BIM62070 - Measuring the profits (particular trades): Mineral extraction: Bullcroft Main Collieries Ltd v O'Grady [1932]17TC93
The issues in this case were whether payments in respect of certain indemnities, and the cost of replacing a furnace chimney, were allowable deductions for tax purposes (see BIM62030).
The company had been granted coal-mining leases, under the terms of which it was liable to compensate the owners of surface lands for any damage caused by subsidence from working the mine. It was not in dispute that such compensation payments were an allowable deduction.
However, under two of the leases the company agreed to make yearly payments to the landlords for each acre under which coal had been worked. In return the landlords agreed that they would indemnify the company against all claims for surface damage.
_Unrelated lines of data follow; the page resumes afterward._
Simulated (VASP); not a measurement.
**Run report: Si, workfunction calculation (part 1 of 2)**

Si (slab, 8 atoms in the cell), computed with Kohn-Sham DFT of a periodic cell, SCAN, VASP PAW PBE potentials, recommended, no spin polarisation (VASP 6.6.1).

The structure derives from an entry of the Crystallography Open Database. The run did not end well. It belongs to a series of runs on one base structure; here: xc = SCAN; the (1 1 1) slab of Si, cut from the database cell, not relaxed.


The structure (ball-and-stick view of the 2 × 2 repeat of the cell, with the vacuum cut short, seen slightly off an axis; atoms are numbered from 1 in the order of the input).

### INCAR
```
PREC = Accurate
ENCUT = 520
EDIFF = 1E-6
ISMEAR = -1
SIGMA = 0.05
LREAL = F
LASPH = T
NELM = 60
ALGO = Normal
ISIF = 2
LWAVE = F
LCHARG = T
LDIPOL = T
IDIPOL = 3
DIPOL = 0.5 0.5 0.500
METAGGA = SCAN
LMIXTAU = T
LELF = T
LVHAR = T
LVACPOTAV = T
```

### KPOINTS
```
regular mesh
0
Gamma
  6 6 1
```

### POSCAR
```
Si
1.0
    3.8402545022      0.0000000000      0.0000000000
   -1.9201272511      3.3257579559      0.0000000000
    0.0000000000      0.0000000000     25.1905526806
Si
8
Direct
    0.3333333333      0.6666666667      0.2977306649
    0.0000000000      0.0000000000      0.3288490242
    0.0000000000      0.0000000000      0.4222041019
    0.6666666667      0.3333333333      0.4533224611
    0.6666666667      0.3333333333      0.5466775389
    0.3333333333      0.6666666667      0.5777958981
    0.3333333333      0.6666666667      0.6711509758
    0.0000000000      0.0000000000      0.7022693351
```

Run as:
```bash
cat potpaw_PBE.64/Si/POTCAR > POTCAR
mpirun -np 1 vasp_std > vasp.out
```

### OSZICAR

In the same year the company replaced a furnace chimney that had become dangerous. An improved chimney was erected on a site close to old chimney.
It was held that the sums paid to the lessors in respect of the indemnities against claims for surface damage were allowable revenue deductions, but the cost of replacing the chimney was capital expenditure and not an allowable deduction for tax purposes.
Rowlatt J said in respect of the chimney:
‘I do not think it is possible to regard that as repairing a subsidiary part of the factory. I think it is simply having a new one… I think the chimney is the entirety here and they simply renewed it.’
Concerning the indemnity payments, he noted:
‘The other point seems to me to be a point of some little difficulty and some little nicety. It is conceded on the one hand and, in fact, it appears from the Addie’s case [see BIM62065], that if you buy outright the right to let down the surface from the surface owners, however you may describe that right in legal language - if you buy that so that you can let down the surface without paying anything more, at the beginning of your operations, that is capital expenditure; you pay that to enable you to start, really. That is clear. On the other hand, if you do not make any arrangements of this kind at all and, as the damage happens, you go to arbitration and you pay the persons whose property is damaged on the surface each time that you cause the damage, that, it is admitted, is a deduction and a revenue expense.’
He also said:
‘You buy a seam of coal for whatever is in it at a certain price - capital expenditure. You go on and you get the coal and pay by the ton - income expenditure, although it is really the coal itself that is given you by a lease from the beginning… In this case, they do not make this payment except where they go under a new acre. The payments are progressively distributed as they work… Have you provided by a capital payment for getting a right or are you really, however it is arranged, conducting your mine upon the principle of having to make incidental payments as you go along to enable you to conduct the mine? Not without some diffidence I think that the Commissioners way of looking at it cannot be disturbed.’